Brazil's Mid-August Inflation Slows for Second Month


Brazil's inflation through mid- August decelerated to the slowest pace in five months, bolstering confidence that the central bank will bring consumer prices back to target next year.

The inflation rate as measured by the benchmark IPCA-15 index decreased to 0.35 percent from 0.63 percent through mid- July as food prices eased, the national statistics agency said in a release today on its Web site. It was less than 0.38 percent median estimate in a Bloomberg survey of 35 economists.

The central bank has raised interest rates three times since April, to 13 percent from a record low 11.25 percent, in a bid to cool domestic demand and inflation running near the 6.5 percent upper limit of the government's target range. Policy makers are expected to raise the benchmark rate to 14.75 percent by the end of the year, according to an Aug. 15 central bank survey of 100 economists.

Brazil's economy is showing signs of slowing in the face of a tightening monetary cycle and worsening outlook for its commodity exports.

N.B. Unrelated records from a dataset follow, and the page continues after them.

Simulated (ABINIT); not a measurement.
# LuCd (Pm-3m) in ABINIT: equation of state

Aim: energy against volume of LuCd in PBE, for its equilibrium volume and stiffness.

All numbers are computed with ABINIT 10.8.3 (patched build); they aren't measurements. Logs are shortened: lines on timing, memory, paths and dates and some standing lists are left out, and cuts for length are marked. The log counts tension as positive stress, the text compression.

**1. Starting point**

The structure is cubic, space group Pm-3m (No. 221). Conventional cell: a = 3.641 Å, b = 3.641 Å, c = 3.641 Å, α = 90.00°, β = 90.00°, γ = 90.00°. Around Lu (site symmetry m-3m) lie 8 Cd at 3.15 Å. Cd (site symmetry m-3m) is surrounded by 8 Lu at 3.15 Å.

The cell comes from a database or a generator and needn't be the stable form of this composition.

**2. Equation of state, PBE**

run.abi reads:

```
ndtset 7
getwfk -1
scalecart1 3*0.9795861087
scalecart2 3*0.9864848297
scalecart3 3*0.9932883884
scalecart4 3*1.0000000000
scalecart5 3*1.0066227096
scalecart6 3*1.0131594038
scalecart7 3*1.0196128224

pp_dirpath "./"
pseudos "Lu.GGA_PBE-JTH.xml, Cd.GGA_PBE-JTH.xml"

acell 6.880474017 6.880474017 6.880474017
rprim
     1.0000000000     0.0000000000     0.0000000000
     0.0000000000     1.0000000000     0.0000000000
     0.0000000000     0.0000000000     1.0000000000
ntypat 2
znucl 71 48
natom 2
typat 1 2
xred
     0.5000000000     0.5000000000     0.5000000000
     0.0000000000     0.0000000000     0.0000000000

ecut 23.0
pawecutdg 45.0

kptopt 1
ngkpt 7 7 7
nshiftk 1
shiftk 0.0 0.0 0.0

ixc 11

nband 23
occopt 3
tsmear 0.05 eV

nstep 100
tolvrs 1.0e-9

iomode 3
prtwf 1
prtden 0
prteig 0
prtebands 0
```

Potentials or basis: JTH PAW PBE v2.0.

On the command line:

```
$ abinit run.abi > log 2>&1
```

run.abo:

Unemployment in July rose for the first time in five months, the national statistics agency said yesterday. Retail sales in June grew a less-than-expected 8.2 percent compared to the same period a year ago, slowing from a 11.1 percent in May.

Today's report showed that the annual inflation rate for the 12 months through mid-August slowed for the first time in five months to 6.23 percent from 6.30 percent in mid-July. Month-on-Month food prices rose 0.25 percent, their lowest reading since November and down from 1.75 percent in mid-July.